Once, conservatives really did intend to repeal the New Deal. Now a
Republican president talks about saving Social Security--albeit with a
phony "privatization" plan--as if society would collapse in the
absence of mandatory savings or government social insurance.
Conservatives complain about the media's erstwhile tendency to label
Soviet hardliners as Russian "conservatives," but it's hard to escape
the conclusion that if Communism were a government program, the
Republican Party would be trying to save it, too. Consider the
about-face that conservatives in this country have pulled with respect
to the Department of Education--one could name other departments as
well--which once was targeted for elimination and now is funded more
generously than ever.
Economics is of some help here, showing both that government is not
necessary for prosperity and that in fact state intervention into the
free market hurts the very people it's supposed to help. Rent control
makes affordable apartments scarce. The minimum wage exacerbates
unemployment. And a basic law of economics is that you get more of
what you subsidize: doles encourage unemployment. Economics suggests
ways in which services now provided poorly and counterproductively by
government can be made available without coercion.
The limits of this are worth keeping in mind, however, and are kept in
mind by libertarians. Economics is not psychology; study of production
and exchange does not tell a person what he should buy. Relative
valuation of goods--without which there can be no economics, since
exchange only takes place when each party values what the other is
offering more than what he himself is selling--does not imply a
relativistic ethics. The ethical assumption of libertarianism--that it
is wrong to murder and steal--is absolute, and other values may be
absolute as well.
Libertarians are not wholly dependent on economics to show how freedom
works, however. From Lord Acton onward, libertarians have taken a keen
interest in history, and noncoercive institutions have a long
established empirical record. Conservatives should be aware of the
evidence. Over the past 200 years the power of the state has grown
exponentially: in earlier eras private initiative and civil society
provided most of the goods that the state now pretends to supply.
Indeed, as libertarian historian-theorists have noted, as state power
grows so civil society proportionally diminishes. Before Social
Security, families and churches cared for the elderly. Now it is
easier for young people to forget their parents and grandparents in
old age; let the government take care of them. Social networks decay
when they aren't used, and the state crowds out civil society.
There is something rather counterintuitive--or just plain
nonsensical--to the belief that bureaucrats and politicians care more
about the elderly than families and communities do. The same holds
true for the notion that the state upholds the interests of children.
No, libertarians do not want to see youngsters emancipated from their
parents. The family is natural and is not upheld, even allowing for
corporal punishment, primarily by force. The power of state over
individual and society, on the other hand, is rather different.

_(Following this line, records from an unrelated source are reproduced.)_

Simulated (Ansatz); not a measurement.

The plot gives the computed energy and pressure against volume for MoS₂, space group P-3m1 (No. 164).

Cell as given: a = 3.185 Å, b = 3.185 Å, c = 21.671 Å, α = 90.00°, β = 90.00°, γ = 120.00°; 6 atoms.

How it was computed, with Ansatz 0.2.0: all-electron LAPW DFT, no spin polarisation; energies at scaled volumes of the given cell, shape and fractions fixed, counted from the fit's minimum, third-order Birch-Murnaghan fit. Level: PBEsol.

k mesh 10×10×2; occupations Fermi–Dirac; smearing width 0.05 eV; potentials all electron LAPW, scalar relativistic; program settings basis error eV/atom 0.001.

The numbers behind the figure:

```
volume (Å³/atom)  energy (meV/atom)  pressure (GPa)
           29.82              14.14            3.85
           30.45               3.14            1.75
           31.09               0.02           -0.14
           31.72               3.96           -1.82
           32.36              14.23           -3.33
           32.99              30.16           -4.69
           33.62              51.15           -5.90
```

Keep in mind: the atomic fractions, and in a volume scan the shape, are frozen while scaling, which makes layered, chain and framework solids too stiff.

Government is nobody's parent, and the idea that President Bush would
be in any sense the father of citizens who are wiser and more just
than he is perversion. When the state treats adults as children,
infantilizing its subjects, the more prudent and older becomes
subservient to the more reckless and younger, for society antedates
the state.
Social conservatives have long faced an apparent paradox. No matter
how Christian the president and members of his party claim to be, no
matter how many "solid" conservatives are elected Congress, the fabric
of the social order continues to fray. At some point the question must
be asked, is this because there still aren't enough good people in
government?--how many would ever be enough? Or is it because the state
by nature, far from buttressing the organs of civilization and the way
of life dear to conservatives, instead undermines those very things?
As Albert Jay Nock once observed, sending in good people to reform the
state is like sending in virgins to reform the whorehouse.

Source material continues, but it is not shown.